This production is thought provoking and performed superblyEllie Kizs

"There are no limits", cries Alex King’s Stepan, his frustration and torment at a fellow comrade’s crisis in conscience a scene of captivating emotion that it is at times disturbing to watch. It is but a fragment of many instances in the production that force the audience to question the ideas and structures that frame our world, from justice to morality to love.
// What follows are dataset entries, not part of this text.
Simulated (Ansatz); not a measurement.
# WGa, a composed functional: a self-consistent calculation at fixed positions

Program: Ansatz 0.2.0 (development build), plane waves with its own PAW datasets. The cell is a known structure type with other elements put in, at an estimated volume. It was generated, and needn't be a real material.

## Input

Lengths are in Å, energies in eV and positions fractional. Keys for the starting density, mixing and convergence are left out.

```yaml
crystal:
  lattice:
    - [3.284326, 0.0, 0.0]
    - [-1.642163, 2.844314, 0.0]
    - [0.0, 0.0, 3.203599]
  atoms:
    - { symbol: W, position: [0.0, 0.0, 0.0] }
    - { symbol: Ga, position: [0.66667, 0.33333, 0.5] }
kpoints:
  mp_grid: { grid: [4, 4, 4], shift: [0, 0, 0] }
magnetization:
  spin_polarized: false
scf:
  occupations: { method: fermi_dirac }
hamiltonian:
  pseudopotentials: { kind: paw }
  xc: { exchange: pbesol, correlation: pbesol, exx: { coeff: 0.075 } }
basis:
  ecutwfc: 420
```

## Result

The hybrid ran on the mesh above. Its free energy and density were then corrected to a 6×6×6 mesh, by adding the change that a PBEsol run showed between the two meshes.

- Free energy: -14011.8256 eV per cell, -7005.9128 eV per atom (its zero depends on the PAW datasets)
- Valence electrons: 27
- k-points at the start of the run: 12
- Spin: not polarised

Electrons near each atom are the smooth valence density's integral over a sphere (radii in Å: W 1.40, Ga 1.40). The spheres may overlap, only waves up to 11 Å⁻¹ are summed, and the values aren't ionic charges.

Nicholas Ashurst’s production is a temporal sweep of conflict and pathos, a moving depiction of Camus’ five revolutionaries, caught in the battle between their desire for justice through terrorist acts and their own suffocating humanity. The intimacy of the Corpus Playroom played a significant role in creating the necessary relationship between character and audience; each furrow of the brow, clench of the jaw, tearful apprehension of the eyes, made me feel like an intruder. The space was used to great effect, characters littered across the stage in their division and mental claustrophobia yet united in this one sphere, at times glaring at each other from afar, at others embracing passionately. The set nor costume design was true to Camus’ early 20th century Russian setting, yet instead of detracting from the piece, it held a peculiar relevance to today’s world of abject terrorism. The lighting, too, struck an incredible resonance; faces half-cast in darkness, shadows flitting across the stage, as if everything, from the actors to the set, was in a moral and human conflict.

It was the ensemble cast, however, that brought light to the darkness of Camus’ less renowned existentialist work. They moved seamlessly together, bouncing off each other’s dramatic energy to the point of complete naturalness. Ashurst’s direction allowed the cast at every moment the chance to exhibit their character, and they each did so with incredible focus. Matthew Bradley’s collected leader, Boris, falling to the floor in anguish and reproach at the thought of having lost the chance to deliver the revolutionary message; the breathless fatigue of a scarred Stepan (Alex King) reflecting upon love and hatred; director Nicholas Ashurst’s pernicious Skouratov, a Satan in a suit, tempting the imprisoned Yanek with freedom and life in exchange for renunciation of his ideology. He was strongly supported by Chloe Booyens’ convincing reminder of the human realm beyond the revolutionaries’ dogma as the assassinated Duke’s bereaved widow. Eloise Poulton as Alexis also captivated as the anxious escapee of the group, and Caspar Lathman gave a surprisingly Dickensian portrayal of Foka, although to a more symbolic effect.

It was Tom Taplin and Evie Butcher as Yanek and Dora respectively that pushed the play forward with instrumental performances. Taplin’s portrayal of the poetic, lively revolutionary was of a perfect pitch, undulating between buoyancy and nervousness. His shell-shocked, wounded speech after his character’s failure to throw a bomb at the Duke and his niece and nephew is incredibly distressing to behold; his breaking crescendo will echo in your mind long after the applause. With Yanek’s demise, however, came Evie Butcher’s rise; she traced with diligence the metamorphosis of her character from gentleness and softness to determined and dogmatic. It was the highlight of the production to witness the strength growing in Butcher’s presence and emotion, her eyes shimmering from weeping fragility to enflamed rebellion with each passing act.

Ashurst’s execution of Les Justes, then, is in conflict with its own source material; a well-moulded cast that are a divided corps, containing energetic performances of exhausted disillusionment. "There are no limits" when it comes to the merciless emotional pull and mental questioning that the performance places upon you from the moment it begins, and although a difficult play to stage in itself, Ashurst manages to elevate his production and give it the spark that it needs to ignite; it does justice to a play that does not know what justice is.